History of Hymns: "Crown Him with Many Crowns"
"Crown Him with Many Crowns"
Matthew Bridges and Godfrey Thring
The United Methodist Hymnal, No. 327
Crown him with many crowns,
the Lamb upon his throne.
Hark! how the heavenly anthem drowns
all music but its own.
Awake my soul, and sing
of him who died for thee,
and hail him as thy matchless King
through all eternity.
Matthew Bridges (1800-1894), like several others of his era, started in the Anglican Church and then, following the lead of John Henry Newman (1801-1890), became a Roman Catholic.
This was the time of the Oxford Movement in England. The Oxford Movement centered on, according to hymnologist Albert Bailey, “claiming for their Anglican Church lineal descent from the original Apostolic Church.” In pursuit of this, adherents to the movement studied the ancient history of the church, its doctrine, and especially its liturgy. In doing so they discovered a wealth of Greek and Latin hymnody from the earliest centuries of the Christian church.
Dated from 1833 with a sermon by John Keble, the movement gained steam under John Henry Newman. The earliest years of the movement were given to translations of Greek and Latin hymns by such important figures as Edward Caswall (1814-1878) and John Mason Neale (1818-1866). Wanting to share in the rich hymnic tradition of the Protestant Church, former Anglican poets now converted to Roman Catholicism such as Frederick Faber (1814-1863) and Matthew Bridges began writing original hymns.
Bridges was born in Essex, England and left the Church of England to become Roman Catholic in 1848, just three years after John Henry Newman had taken that course. He lived his latter years in Quebec, Canada, returning to England before his death.
He published two small volumes of hymns, Hymns of the Heart (1847) and The Passion of Jesus (1852). “Crown him with many crowns” was published in the second edition of Hymns of the Heart in 1851 in six, eight-line stanzas. According to Methodist hymnologist Fred Gaely’s research, the stanzas appear under the title “In capite ejus, diamemata multa, Apoc. xix. 12” (“His [the rider of the white horse] eyes are like a flame of fire, and on his head are many diadems; and he has a name inscribed that no one knows but himself.”)

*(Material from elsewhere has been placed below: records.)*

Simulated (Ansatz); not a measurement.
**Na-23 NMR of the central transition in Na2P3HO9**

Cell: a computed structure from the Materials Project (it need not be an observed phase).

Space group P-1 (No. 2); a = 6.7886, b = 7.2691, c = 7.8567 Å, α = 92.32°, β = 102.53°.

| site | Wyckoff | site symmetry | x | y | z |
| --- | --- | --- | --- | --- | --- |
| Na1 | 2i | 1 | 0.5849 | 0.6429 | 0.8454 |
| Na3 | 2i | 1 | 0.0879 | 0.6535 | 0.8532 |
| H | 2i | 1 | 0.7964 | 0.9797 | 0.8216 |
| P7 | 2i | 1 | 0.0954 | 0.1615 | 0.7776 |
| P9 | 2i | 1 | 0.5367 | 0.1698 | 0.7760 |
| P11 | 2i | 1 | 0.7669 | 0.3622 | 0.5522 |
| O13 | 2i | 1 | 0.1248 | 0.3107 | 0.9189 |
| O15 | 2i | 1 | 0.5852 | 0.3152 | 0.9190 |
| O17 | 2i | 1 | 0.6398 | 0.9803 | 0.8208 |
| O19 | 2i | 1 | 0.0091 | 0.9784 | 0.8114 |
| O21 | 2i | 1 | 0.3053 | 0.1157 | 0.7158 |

Once the hymn appeared in the Appendix to the first edition of Hymns Ancient and Modern (1868), the monumental hymnal of the Oxford Movement, its future was assured.
If there was ever a hymn that suited Christ the King Sunday (last Sunday before Advent begins a new Christian Year), it is this hymn. The original six stanzas mention six crowns: “Crown him . . . the Lamb upon the throne” (stanza one) drawn from Revelation 22:1; “Crown him the Virgin’s Son” (original stanza two); “Crown him the Son of God” (original stanza three); “Crown him the Lord of Love” (original stanza four); “Crown him the Lord of Peace” (original stanza five); and “Crown him the Lord of Years” (original stanza six).
Hymnology scholar J. R. Watson, notes that, “During the 1870s, objections were made to Bridge’s words, perhaps because of the complex references to the Blessed Virgin Mary.” Godfrey Thring (1823-1903), an Anglican priest, composed a new version and published it in his Hymns and Sacred Lyrics (1874). The United Methodist Hymnal, like many others, combines a stanza of Thring’s text (stanza two) with three from Bridges’ original.
A good or even a great text does not survive without a stirring tune. DIADEMATA (meaning “crowns”) is the tune that was written by Sir George Job Elvey (1816-1893) for this hymn when it was published in the Appendix of Hymns Ancient and Modern in 1868. Watson agrees with most when he observes, “[DIADEMATA] makes a magnificent setting for the text, march-like and joyful without ever becoming mechanical or strident.” The popular tune appears four times, each to a different text, in The UM Hymnal.